In the tooth and claw world of Monkey Politics, we might expect it to be the biggest and baddest ape who always ascends to alpha-hood; it is true that often a bullying thug will get ‘elected’ to power-
Note: apes choose their leaders in pretty much the same way as humans do, i.e. with public shows of support, presenting of gifts, and offers of sex.
-The troop’s new Tough-Monkey will terrify his enemies with shock and awe acts of violence and authority. Neighbouring troops will quail in fear. Sadly, the reign of terror is usually pointed inwards too, and the weak and out of favour in the bully’s home troop will also suffer.
More often than we would expect though, it will not be an egotistical thug who ascends, but a wise and friendly contender who is helped by his allies to climb the greasy-branch. A successful Love-Monkey’s authority will not come from threats and fear, but from a coalition network built on trust and reciprocity.
Monkeys are not moral philosophers. These two styles of Ape governance are a record of what works—Darwin has taken care of all the strategies that don’t—and not abstract utopias thought-up by inscrutable bearded academics pontificating about how the world ‘should’ look.
The politics of Love-Monkey and Tough-monkey—the embryonic Left and Right—are both valid answers to the question of how to structure a primate society.
Monkey-left believes that all apes are inherently and fundamentally good, and if you treat them with respect and dignity, they will reciprocate and behave in an acceptable manner.
Monkey-right, on the other hand, understands a tooth and claw world. It knows that when the shit hits the palm, the neighbouring troop will always be looking for an advantage and even unsupervised members of the home troop are watching for an opportunity to cheat and steal.
Taking these ideologies to human extremes:
Right sees a hard-knocks jungle out there,
while Left wants a garden of unconditional love.
Any parent knows that neither extreme is viable.
Too much love without tough discipline builds mollycoddled, indignant, tantrum-prone children—who will probably grow up to take positions as entitled social sciences professors.
Tough discipline, with too little love, will give rise to a brood of cowed, uncreative monsters who will one day make daddy proud by becoming bullying sociopathic CEOs.
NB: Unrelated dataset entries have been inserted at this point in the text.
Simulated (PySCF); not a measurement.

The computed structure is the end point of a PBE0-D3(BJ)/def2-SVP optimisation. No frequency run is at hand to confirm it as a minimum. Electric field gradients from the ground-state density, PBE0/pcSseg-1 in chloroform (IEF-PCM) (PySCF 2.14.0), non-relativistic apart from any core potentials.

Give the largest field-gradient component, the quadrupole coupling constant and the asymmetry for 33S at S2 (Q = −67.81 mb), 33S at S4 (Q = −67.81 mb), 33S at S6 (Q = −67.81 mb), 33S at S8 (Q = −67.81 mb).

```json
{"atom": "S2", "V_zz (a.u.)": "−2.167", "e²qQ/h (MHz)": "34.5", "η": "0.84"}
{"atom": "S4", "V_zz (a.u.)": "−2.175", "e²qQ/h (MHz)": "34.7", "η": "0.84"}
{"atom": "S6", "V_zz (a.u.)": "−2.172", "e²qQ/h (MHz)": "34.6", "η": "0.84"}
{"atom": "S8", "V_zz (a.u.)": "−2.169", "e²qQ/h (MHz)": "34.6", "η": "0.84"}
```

Listening to the Monkey within, we recognise that we actually need a mix of both: leaders who are realists and accept the world’s inclement truths, while still possessing enough compassion to protect us from that beastly base reality.
Tough, without the Love, is just survival of the thuggish.
Love, without a dose of tough, only suffices to pave our paths with the fragile good-intentions of wishful thinking.
Success depends on a mix. A society run on only unconditional love will eventually be eradicated by any violent neighbour who sees their world a little less rosy; just as any society ruled by authoritarian tough guys will inevitably become irrelevant as the free-flowing creativity of the peoples around them produces better ways of doing stuff—including napping flint and sharpening sticks…
But I’m repeating myself!
We know all this!
Even Monkey knows this!
So why do we spend all our time fighting about whether Red or Blue is best?
If this was a Disney film, it would probably come back to the pantomime troop of evil baboons hiding behind the curtain of palm fronds… the ones expertly playing one side of chimps against the other so that they can steal all the bananas… [you know who I’m talking about].
Stop wasting time bickering folks!
Accept Tough-Love!
Its Monkey logic!
To paraphrase the economist Walter Williams, ‘Dispassionate analysis [Tough], enables Compassionate policies [Love].’